In order to enable networks to dynamically switch among accelerators in real time, we adopt a collaborative architecture, and the overall system architecture is shown in Fig. 1. The compiler is responsible for generating the corresponding control instructions according to the network to be accelerated and does not participate in the acceleration process of the network. The host computer is responsible for collaborating with the accelerator, sending the instructions, weights, and data required by the accelerator to the accelerator, and reading the data in the DDR after receiving the completion signal from the accelerator and carrying out the corresponding post-processing, such as the PnP algorithm, etc. All the data control inside the accelerator is carried out by the DDR. The data control inside the accelerator is all taken care of by the instruction decoder, while the instructions controlling the accelerator to perform the computation are generated by the compiler before the accelerator is deployed, and then written into the instruction registers of the accelerator by the host computer through the AXI-Lite bus. Similarly, the image data required for the accelerator computation and large data such as weights are written by the host computer via the AXI bus to the DDR to be processed. When the decoder detects the start instruction or the completion signal of the previous instruction in the instruction register, it starts to decode the next instruction and calls the corresponding module in the arithmetic library to complete the corresponding calculations. If the next instruction is the completion instruction, the accelerator sends a completion interrupt signal to the host computer, which is a complete acceleration process.

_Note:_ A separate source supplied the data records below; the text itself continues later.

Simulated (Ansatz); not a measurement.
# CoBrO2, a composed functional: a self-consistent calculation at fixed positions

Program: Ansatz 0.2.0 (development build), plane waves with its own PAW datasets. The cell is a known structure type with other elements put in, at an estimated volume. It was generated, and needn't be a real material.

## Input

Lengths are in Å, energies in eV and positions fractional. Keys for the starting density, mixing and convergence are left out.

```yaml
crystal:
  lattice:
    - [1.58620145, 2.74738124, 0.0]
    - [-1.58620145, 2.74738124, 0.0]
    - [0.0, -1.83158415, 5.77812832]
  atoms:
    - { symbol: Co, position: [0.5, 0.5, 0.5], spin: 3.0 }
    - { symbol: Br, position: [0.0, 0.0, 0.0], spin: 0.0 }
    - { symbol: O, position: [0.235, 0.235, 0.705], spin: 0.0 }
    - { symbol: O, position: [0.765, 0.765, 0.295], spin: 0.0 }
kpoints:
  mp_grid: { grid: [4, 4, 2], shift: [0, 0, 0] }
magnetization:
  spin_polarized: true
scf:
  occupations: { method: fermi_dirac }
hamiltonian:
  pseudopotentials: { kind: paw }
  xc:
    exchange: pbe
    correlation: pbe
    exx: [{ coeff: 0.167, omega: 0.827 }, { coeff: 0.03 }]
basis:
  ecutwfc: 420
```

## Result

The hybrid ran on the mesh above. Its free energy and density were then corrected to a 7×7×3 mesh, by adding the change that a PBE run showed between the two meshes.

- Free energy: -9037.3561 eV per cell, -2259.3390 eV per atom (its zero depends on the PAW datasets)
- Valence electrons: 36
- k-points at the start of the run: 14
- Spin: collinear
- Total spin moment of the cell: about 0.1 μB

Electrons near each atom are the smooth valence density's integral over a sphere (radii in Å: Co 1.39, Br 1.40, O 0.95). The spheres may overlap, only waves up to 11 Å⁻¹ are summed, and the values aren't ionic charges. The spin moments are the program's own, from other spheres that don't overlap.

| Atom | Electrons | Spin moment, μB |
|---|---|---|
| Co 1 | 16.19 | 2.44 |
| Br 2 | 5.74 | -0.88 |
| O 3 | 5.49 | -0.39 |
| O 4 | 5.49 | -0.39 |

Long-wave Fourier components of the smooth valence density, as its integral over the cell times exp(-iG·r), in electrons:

Fig.1 Overall System Architecture

In this work, the host computer can also achieve dynamic clock output by accessing the DRP through configuration registers using the AXI-Lite interface, with the control module shown in Figure 2. This design allows the accelerators deployed at the edge to increase the operating frequency in real time according to the intensity of the work to achieve higher real-time performance, and also reduce the operating frequency to reduce power consumption. In practical tests, under the premise of meeting the timing convergence, this accelerator module supports an operating frequency of up to 225MHz, and the power consumption under different operating intensities is discussed in detail in Section V.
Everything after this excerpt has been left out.